Mazule, perhaps it's time to surround yourself with less US things and try to find out more about the Swiss things and quirks. It's perhaps one way to deal with homesickness and a way to grow to love your host country.

I've been here two years. It was around the one-year 'anniversary' that I realised I considered CH home now. This is where I have built a life with my Other Half and where I have a daily or weekly routine.

Have you checked out the local library nearest to where you live? Watch a couple of Swiss films, such as 'Kleine Fische' (Small Fishes) which have English subtitles. Even smalltown libraries can be very well stocked with CDs and DVDs as well as books and magazines. Read a few children's books in German (you might not understand every word but they're delightful) and your toddler will love it too.

Hope you're making more friends in your locale. All the best.

We moved to CH back in 1991 (my wife and I with three kids 1,2and 3 years old).

First day we arrived, we went to Migros for shopping and that was the first SHOCK. Specially when we learned that we had to pay for the bags to carry our stuff. In the US not only we did not pay for bags but we were given the choice of "paper or plastic"

Now after 17 years, we both (my wife and I) agree that the move was the BEST THING WE DID IN OUR LIVES.

We are so very greatful to have raised out children here in CH. We do not think we will ever go back and live in the US (we have both American and Swiss citizenship). My daughter went to the US last year for collage. It did not take a year until she decided to come back and now she is studing in Franch part of CH in an excellent school. The boys are in Uni Zurich and ETH.

Good luck to those who are new. Make the best of it. Know that there are thousands of people all around the world who would kill to have the opportunity to live in Switzerland so ENJOY IT.

Good post in that you seem to feel it's your responsibility to fit in, to me that is half the challenge. I think many people that struggle here do so because they don't acknowledge this.

You will always hold on to things American, watch American TV, complain Italian pizza is crap (ignore that, it's an "in" joke) but this is nothing to worry about. The key, in my view, is to start at the basics, work out how the boring stuff works (utility bills, tax returns etc etc) and just accept that's just how it is here and probably won't change. Constantly being challenged, and putting off, the admin stuff can be pretty straining.

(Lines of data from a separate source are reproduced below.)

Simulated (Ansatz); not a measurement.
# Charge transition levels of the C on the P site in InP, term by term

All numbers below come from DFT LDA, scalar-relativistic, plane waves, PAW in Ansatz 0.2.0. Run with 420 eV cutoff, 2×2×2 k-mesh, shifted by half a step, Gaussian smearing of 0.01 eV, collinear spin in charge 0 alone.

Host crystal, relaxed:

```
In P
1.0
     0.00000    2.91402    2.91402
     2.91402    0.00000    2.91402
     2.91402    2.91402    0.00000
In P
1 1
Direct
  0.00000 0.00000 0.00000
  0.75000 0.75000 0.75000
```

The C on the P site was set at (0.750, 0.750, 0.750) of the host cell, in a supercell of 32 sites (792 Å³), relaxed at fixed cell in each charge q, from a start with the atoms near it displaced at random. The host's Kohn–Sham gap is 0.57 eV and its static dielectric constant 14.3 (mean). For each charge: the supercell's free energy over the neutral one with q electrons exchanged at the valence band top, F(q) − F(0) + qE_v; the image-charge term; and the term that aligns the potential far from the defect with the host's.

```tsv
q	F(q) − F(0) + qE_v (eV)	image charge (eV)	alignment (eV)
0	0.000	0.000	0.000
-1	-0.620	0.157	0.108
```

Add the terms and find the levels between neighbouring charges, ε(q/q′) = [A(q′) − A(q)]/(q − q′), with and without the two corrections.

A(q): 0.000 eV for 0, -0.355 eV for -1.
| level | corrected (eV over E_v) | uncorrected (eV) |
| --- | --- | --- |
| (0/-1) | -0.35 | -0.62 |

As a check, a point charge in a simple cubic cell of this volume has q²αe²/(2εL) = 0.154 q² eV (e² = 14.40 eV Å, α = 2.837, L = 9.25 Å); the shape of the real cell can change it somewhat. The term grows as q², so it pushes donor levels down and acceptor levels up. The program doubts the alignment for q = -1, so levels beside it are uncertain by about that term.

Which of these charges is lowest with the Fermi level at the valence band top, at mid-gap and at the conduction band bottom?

If you have time for it start an intensive German course, put your kids into Krippe (Nursery) a few days a week to accommodate this if you budget will allow. Not speaking the language of those around you is, obviously, one of the biggest reason people feel isolated. I've been here for over 3 years, speak crap German, and have only just realised that this is the key to Switzerland really feeling like my home. Pick the course carefully too, the last thing you want (IMO) is to be in a course full of Americans, there are other groups to meet your country folk.

In short everybody on here has been through it, it's not easy, but you have to take the mindset that you are going to stick with it. It does get easier believe me.

For your kids it is probably the best place they could grow up, they will speak two languages fluently and probably end up keen skiers as well as enjoying the best from 2 very different cultures. Our plans are to stay here minimum 10 years for this very reason, our 7 month old son, and the feeling I'm going to be here long term is a positive one, I'd guess that in 10 years I'd need a very strong reason to leave.

Best of luck.

I have lived in a number of different countries, and worked in more, and I know what you mean. I think part of the strain on you is perhaps that you feel under an obligation to adjust (because you are here physically), but mentally have not yet reached the stage where you really want to yet. So you simultaneously feel you ought to try to be a local, while your heart is still elsewhere.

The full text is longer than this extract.